To some, the trafficking, exploitation, and physical abuse of women and girls in developing countries are such obvious social problems that the solution seems simply to stop it through tighter laws and crackdowns in enforcement.
Yet news of a new report published the Phnom Penh Post reinforces a picture of gender-based violence in Cambodia as existing at the nexus of poverty, human rights and cultural norms in ways that can help to explain why trafficking remains such a robust practice in Cambodia, and why the enforcement of stricter laws and tighter governance is not the panacea for this serious ill.
Katherine Brickell, a senior lecturer in human geography at Royal Holloway at the University of London, surveyed more than 1,000 women and men over two years. Her goal was to better understand partner violence in the wake of Cambodia's new Law on the Prevention of Domestic Violence and the Protection of the Victims, which passed seven years ago.
Her findings describe a class of beings with very little rights and even less personal agency.
Longstanding gender codes in Cambodia dictate that women confine themselves primarily to the home, to childbearing and rearing. Their role is to be subservient to their husbands.
What's more, very few women are aware of their rights under the law when it comes to equality, or a life free from violence, and even fewer men are. Out of the thousands of individuals surveyed for Brickell's study, only six percent of men said they knew about a woman's right to a life free from domestic violence. Only six percent. Take a moment to think about that.
It's impractical and economically impossible for victims to assert their rights. Since most are so dependent upon male partners, removing a violent and abusive (but wage-earning) spouse would simply plunge victims and their children into poverty. Law enforcement has expressed hesitancy to implement these laws for that very reason.
The report paints a picture of women as rights-less creatures who lack standing before the law and resources of their own. So it makes it easy to see how the exploitation and trafficking of women and girls could continue to exist today.

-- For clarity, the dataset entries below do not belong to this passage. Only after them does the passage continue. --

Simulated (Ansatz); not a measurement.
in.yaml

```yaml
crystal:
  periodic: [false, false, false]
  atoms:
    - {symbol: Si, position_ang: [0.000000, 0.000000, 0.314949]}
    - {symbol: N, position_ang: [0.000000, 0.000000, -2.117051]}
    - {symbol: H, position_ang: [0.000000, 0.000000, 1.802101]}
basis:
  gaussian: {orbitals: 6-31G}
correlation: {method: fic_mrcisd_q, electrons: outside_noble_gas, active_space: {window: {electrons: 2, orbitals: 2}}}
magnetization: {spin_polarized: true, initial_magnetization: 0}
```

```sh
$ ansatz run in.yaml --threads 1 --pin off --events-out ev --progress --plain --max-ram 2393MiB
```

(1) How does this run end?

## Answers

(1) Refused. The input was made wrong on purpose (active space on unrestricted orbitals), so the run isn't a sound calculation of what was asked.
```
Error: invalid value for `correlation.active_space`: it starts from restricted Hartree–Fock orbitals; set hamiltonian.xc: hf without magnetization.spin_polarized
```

While raising awareness of the laws and reducing economic dependency would certainly help, these are long-term propositions. Unless we are prepared to see gender-based violence and the trafficking of women and girls continue to flourish, we have to look for additional ways to change conditions on the ground.
In the short term, it makes more sense to address the significant but often unspoken problem of attitudes about masculinity, which define the domination of, and violence towards, women as a male privilege. We need to move the needle so that violence toward women is considered an aberration rather than an accepted norm.
This will not happen because international NGOs parachute staff into local villages with solutions. This is a struggle that can only be waged effectively by Cambodians themselves.
One way is to help women and girls who have been abused and/or trafficked to develop their own means of support. This happens by listening to the survivor voice and providing opportunities that meet their needs, like skills training and education, so that they can return to their communities as empowered and educated earners who will challenge long-standing cultural norms that promote the oppression of women and girls.
Another is to begin bringing together supportive communities of men who are willing to promote a definition of masculinity that is neither violent nor oppressive and encouraging them to speak out to their peers. This is an approach that has worked successfully in dozens of other countries with groups like Promundo in Brazil and Sonke Gender Justice in Africa.
Stopping violence and trafficking is a long-term proposition. Yet we must be willing to commit to this goal and to elevating local voices to create that change. Though it will take time, the change will come.